Direct sum of completions is faithfully flat

Question

Let $R$ be a commutative Noetherian ring (with unity). For every maximal ideal $\mathfrak{p}$, denote by $R_{\mathfrak{p}}$ the completion of $R$ at $\mathfrak{p}$. I wish to show that $\bigoplus_{\mathfrak{p}} R_{\mathfrak{p}}$ is a faithfully flat $R$-module. If $R$ is Noetherian, then $R_{\mathfrak{p}}$ is flat for every $\mathfrak{p}$, and so $\bigoplus_{\mathfrak{p}}R_{\mathfrak{p}}$ is flat. Let $M$ be an $R$-module. We need to show that if $\left(\bigoplus_{\mathfrak{p}} R_{\mathfrak{p}}\right)\otimes_R M=0$, then $M=0$. We have $$0=\left(\bigoplus_{\mathfrak{p}} R_{\mathfrak{p}}\right)\otimes_R M\cong \bigoplus_{\mathfrak{p}} (R_{\mathfrak{p}}\otimes_R M).$$ We need to deduce that if $R_{\mathfrak{p}}\otimes_R M=0$ for every $\mathfrak{p}$, then $M=0$. This is clear if instead of the completions one considers the localisations. But is this still true in our setting?

Answer 1

If there is a nonzero element $a\in M$ then there is a maximal ideal $\mathfrak{p}$ containing the annihilator of $a$, giving us an injective map $R/\mathfrak{p} \to M$. By flatness, there is an injective map $R_\mathfrak{p} \otimes R/\mathfrak{p} \to R_\mathfrak{p} \otimes M$.

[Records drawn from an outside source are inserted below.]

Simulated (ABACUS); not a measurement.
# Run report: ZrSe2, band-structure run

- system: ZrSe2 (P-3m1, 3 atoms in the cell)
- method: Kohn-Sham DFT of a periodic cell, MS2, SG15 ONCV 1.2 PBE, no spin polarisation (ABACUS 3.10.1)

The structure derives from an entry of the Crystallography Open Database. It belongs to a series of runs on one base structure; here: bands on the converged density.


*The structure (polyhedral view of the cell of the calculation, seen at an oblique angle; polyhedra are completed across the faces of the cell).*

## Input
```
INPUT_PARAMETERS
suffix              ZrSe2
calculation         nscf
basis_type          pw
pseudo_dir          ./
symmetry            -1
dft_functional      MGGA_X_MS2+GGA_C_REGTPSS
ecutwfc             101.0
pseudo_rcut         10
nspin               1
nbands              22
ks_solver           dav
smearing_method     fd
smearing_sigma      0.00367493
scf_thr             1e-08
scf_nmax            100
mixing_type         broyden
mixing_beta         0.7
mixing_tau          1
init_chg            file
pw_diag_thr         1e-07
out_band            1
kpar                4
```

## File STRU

But $R_\mathfrak{p} \otimes R/\mathfrak{p} = R_\mathfrak{p} / \mathfrak{p}R_\mathfrak{p} \neq 0$, so $R_\mathfrak{p} \otimes M \neq 0$.

Note that this points to a more general fact: to check that a flat module is faithfully flat, it's enough to check that its tensor product with $R/\mathfrak{p}$ is nonzero for all maximal ideals $\mathfrak{p}$.